Mexican Nationals and Latinos: 1940s-1950s
The Latino experience in Iowa during 1940s included demographic growth, community building, and strong support for the Allied war effort when the United
States entered World War II in 1941. By the end of 1945 over 500,000 Latinos had served in the armed forces, many with distinction. In the 1940s close to 3,000 Latinos were residing in Iowa. Like other U.S. citizens, Latinos in Iowa volunteered and were drafted into the war. Others never returned, giving their life for liberty, democracy, and freedom. One such individual was Private John M. Piloto who entered the Army on March 3, 1942, being killed in action in Germany on February 10, 1945. Private Piloto was born in Fort Madison on March 21, 1923, and he spent his entire short life in Iowa.
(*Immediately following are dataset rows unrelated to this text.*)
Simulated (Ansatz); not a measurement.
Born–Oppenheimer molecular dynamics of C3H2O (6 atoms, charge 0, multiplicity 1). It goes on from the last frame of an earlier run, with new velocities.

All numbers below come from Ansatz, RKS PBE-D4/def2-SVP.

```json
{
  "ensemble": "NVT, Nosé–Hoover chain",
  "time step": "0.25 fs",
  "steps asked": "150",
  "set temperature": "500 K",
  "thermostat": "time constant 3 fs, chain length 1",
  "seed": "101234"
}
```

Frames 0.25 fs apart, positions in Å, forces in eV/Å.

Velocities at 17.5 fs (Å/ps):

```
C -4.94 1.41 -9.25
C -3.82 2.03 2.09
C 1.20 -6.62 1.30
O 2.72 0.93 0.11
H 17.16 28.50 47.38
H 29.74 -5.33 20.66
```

Overall, Latinos are considered by many to have received the highest number of medals for valor of any ethnic group during World War II. According to one source Lando Valadez, from Des Moines, received one of the few Silver Stars awarded to Iowans. Latinas in Iowa played a vital role on the home front. Ila Plasencia had two brothers serving in World War II, and both were killed in action. One brother survived the Bataan Death March of 1942 in the Philippines, only to die as a prisoner of war. Ila, as a high school student, organized an all-Latina organization called the Twelve Stars, which performed community work. During World War II members of Twelve Stars wrote letters and sent care packages to servicemen. One of the other great contributions Latinos and Latinas made during the 1940s was their labor for the war effort.
In a twist of historical irony, as soon as the United States had deported nearly 500,000 Mexicans in the 1930s, almost an identical number was imported in the 1940s under a bilateral agreement. Historically, Latino labor has been viewed as tractable, expendable, and a necessary condition throughout the twentieth century. The movement of Latinos into Iowa during the 1940s is attributed to the global conflict that erupted in Europe and Pacific theatres of war that enveloped the United States in 1941. In short, because of a massive mobilization for the war effort, the United States found itself with a shortage of laborers in key areas, such as in agriculture and the railroad industries. One of the solutions for this dilemma was the development and implementation of the Emergency Farm Labor program in 1942 that advocated the use of multiple forms of labor to include children, prisoners, women, the elderly, as well as the importation of foreign labor. Overall, what became known as the Bracero program has been well documented for places such as California, Texas, Washington, Idaho, and Oregon, but no studies exist examining the use of Mexican nationals in Iowa.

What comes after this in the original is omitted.